New or Continuation?
New initiative.
Nature of Work
Non-technical — governance, legal, program management, and reporting.
Milestones
| Milestone | Deliverable | Acceptance Criteria | Weeks |
|---|---|---|---|
| M1.1 — Council Constitution | Both councils chartered; members named; conflict of interest policies signed; first meeting held. | Both charters published on-chain. Zero founding entity employees. First meeting minutes within 72 hours. | 6 |
| M1.2 — d(OSPO) Entity Formation | Legal entity constituted; governance documents published; operator agreement executed; accountability transferred from Open Source Cowboy Consulting. | Registration confirmed. Documents published on-chain. Agreement executed. | 24 |
| M1.3 — Quarterly Reports (ongoing) | Quarterly outcome reports for all active programs published on-chain throughout the term. | Reports published within 14 days of each quarter end. All active programs covered. | 13, 26, 39… |
Budget — WP1
| Category | Description | Total (ADA) |
|---|---|---|
| Staffing | Head of d(OSPO) / Director of Operations; Program Manager; Contract Support; Community Manager; Part-time Legal Support | 1,000,000 |
| Operational Costs | Infrastructure, tooling, compliance, and administrative overhead required to operate over the full 36-month term | 500,000 |
| Advisory Councils | External Open Source Advisory Council and Technical Community Advisory Council — 1,000 ADA per member per month; seat-based selection | 500,000 |
| TOTAL WP1 | 2,000,000 ADA |
Work Package 2 — Maintenance Fund
Description
WP2 is the core sustainment program, deploying 6,000,000 ADA over 36 months to provide long-term, continuity-oriented funding for Cardano's highest-risk open source infrastructure: protocol libraries, wallet SDKs, developer tooling, indexers, and shared CI infrastructure across all languages in use in the Cardano stack.

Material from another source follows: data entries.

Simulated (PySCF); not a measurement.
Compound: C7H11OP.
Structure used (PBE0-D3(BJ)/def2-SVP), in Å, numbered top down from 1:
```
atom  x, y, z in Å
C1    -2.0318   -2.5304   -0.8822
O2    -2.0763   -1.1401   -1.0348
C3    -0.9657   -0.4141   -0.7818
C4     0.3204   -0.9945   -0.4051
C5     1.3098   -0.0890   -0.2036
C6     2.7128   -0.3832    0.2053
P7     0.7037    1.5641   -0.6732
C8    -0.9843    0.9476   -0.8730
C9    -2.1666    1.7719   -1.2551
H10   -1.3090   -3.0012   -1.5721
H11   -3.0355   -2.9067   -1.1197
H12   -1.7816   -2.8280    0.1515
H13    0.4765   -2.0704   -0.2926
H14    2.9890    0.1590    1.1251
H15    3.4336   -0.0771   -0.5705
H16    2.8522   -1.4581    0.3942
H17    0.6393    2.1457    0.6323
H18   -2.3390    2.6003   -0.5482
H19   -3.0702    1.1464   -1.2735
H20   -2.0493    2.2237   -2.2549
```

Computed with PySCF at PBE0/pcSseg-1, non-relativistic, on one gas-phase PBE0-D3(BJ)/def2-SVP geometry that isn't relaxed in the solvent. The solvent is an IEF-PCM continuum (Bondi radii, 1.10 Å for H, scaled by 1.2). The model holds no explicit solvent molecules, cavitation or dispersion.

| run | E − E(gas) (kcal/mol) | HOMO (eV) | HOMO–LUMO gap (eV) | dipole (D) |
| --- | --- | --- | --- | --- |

It opens with a full dependency audit in months 1–3: scanning the full Cardano OSS stack, generating SBOMs in SPDX/CycloneDX format, scoring dependency centrality and bus factors, and publishing a coverage gap analysis. All retainer selection follows a published priority formula approved by the External Open Source Advisory Council before any project is selected. No selections are made outside it.
Three retainer tiers:
Tier 1 (centrality 70+, bus factor 1–2): 5–6 projects at 80,000–120,000 ADA/yr.
Tier 2 (centrality 40–70, bus factor 2–3): 6–8 projects at 40,000–70,000 ADA/yr.
Tier 3 (centrality below 40): up to 8 projects at 20,000–40,000 ADA/yr.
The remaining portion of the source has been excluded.